As she constructs national identity in her artwork, Kahlo manipulates pre-Columbian mythology to establish an identity that, through spirituality, connects nature with her homeland and this is most obviously seen in her 1949 painting titled El abrazo de amor entre el universo, la tierra (México), yo, Diego y el señor Xólotl. Immediately, through the title Kahlo asserts the relationship between herself, whose bodily image also resembles a symbolic Mexican identity, the powers of nature and the very land of Mexico itself. When viewing the painting this becomes even clearer as the figures depicted fit together in one natural embrace which leads to a harmonic and synergetic relationship. This harmony is emphasised through the many parallels and dualisms which are layered through the painting. One that is noticeable is the replication of the wound that sprawls across both the neck of Kahlo and the earth goddess. Kahlo references bodily scars in other paintings such as Recuerdo de la herida abierta, where Kahlo pulls back her dress revealing an injured leg. Here the non-healing wound symbolises those of Mexico’s brutal past (Gannit 2002). Kahlo also uses wounds, specifically those located across the neck as a reference to the severed neck of Aztec goddess Coatlicue. Kahlo frequently uses Coatlicue as a motif in her work and she forms an important symbol in Kahlo’s mexicanidad (Helland 1990: 8). Coatlicue, mother of the Gods who gave birth to the moon and stars (Franco 2004) is a complex character open to various modern day interpretations. However, by referencing Coatlicue in El abrazo de amor entre el universo, la tierra (México), yo, Diego y el señor Xólotl, Kahlo is emphasising the relationship between Aztec mythology and the Mexican land, through which she constructs her national identity.

Continuing to use the body alongside bloody imagery as a physical space which mimics the suffering of the land, Kahlo makes further references to pre-Columbian spiritual practice through the bleeding chest. For the Aztecs, the heart was the centre of consciousness and in art this was represented through blood on the breast (Helland 1992). This lesion therefore represents a spiritual wound caused by Kahlo’s lack of spiritual guidance. On the chest of the earth goddess the bloody cut runs into her breast which then leaks a drop of milk whilst a tree also sprouts from the wound; a sign of regeneration and an allusion to the duality of life and death that governs much of Aztec spirituality. The tree and the milk drop on the body of the earth goddess symbolise a continual cycle of renewal and rebirth, referencing the connection between nature and the rebirth of the Mexican national identity and its source of life as the wounds of the past.
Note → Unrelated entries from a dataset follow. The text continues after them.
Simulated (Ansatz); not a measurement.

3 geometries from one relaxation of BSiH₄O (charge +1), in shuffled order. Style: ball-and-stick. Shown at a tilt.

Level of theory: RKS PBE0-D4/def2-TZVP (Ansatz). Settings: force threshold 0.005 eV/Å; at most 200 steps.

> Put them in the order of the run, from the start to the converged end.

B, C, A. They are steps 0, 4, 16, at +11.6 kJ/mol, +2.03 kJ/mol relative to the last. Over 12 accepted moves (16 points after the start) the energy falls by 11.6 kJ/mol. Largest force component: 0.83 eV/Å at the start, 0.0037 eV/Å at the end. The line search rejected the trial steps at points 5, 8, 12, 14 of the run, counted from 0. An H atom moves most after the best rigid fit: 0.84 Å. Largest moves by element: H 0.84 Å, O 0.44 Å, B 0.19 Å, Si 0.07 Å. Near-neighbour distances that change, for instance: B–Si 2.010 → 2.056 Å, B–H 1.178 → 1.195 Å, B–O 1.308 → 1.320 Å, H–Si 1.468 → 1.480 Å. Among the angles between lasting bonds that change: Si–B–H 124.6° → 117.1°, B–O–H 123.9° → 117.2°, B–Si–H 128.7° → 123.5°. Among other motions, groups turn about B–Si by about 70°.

In closing, Frida Kahlo constructs a unique national identity through her artwork by engaging with religious and cultural iconography and imagery, bringing together a mestizaje and spirituality that defines her and communicates with the Mexican population. Kahlo defines national identity to represent the modern and mestizo Mexican and in doing so redefines female gender roles, challenges the post-revolutionary government’s ideal and asserts her pride in her heritage and homeland. Through simultaneously drawing on Christian and pre-Columbian sources, Kahlo refocuses their significance as she removes them from their traditional religious context and employs them in her unique modern one. Through examining how Kahlo carries out this process in just three of her paintings it is possible to begin to understand the broader situation of Mexico at the time whereby many artists were using their art as a medium for defining a mexicanidad. Analysing Kahlo’s work through this one lens displays how she establishes a national identity that not only represents her but also the wider population. Ultimately, this reveals the ignorance in the readings of Kahlo’s art that simply interpret her paintings as biographical diary entries and overlook the significance of the often subtle adaptations of and allusions to religious and cultural symbols in her work.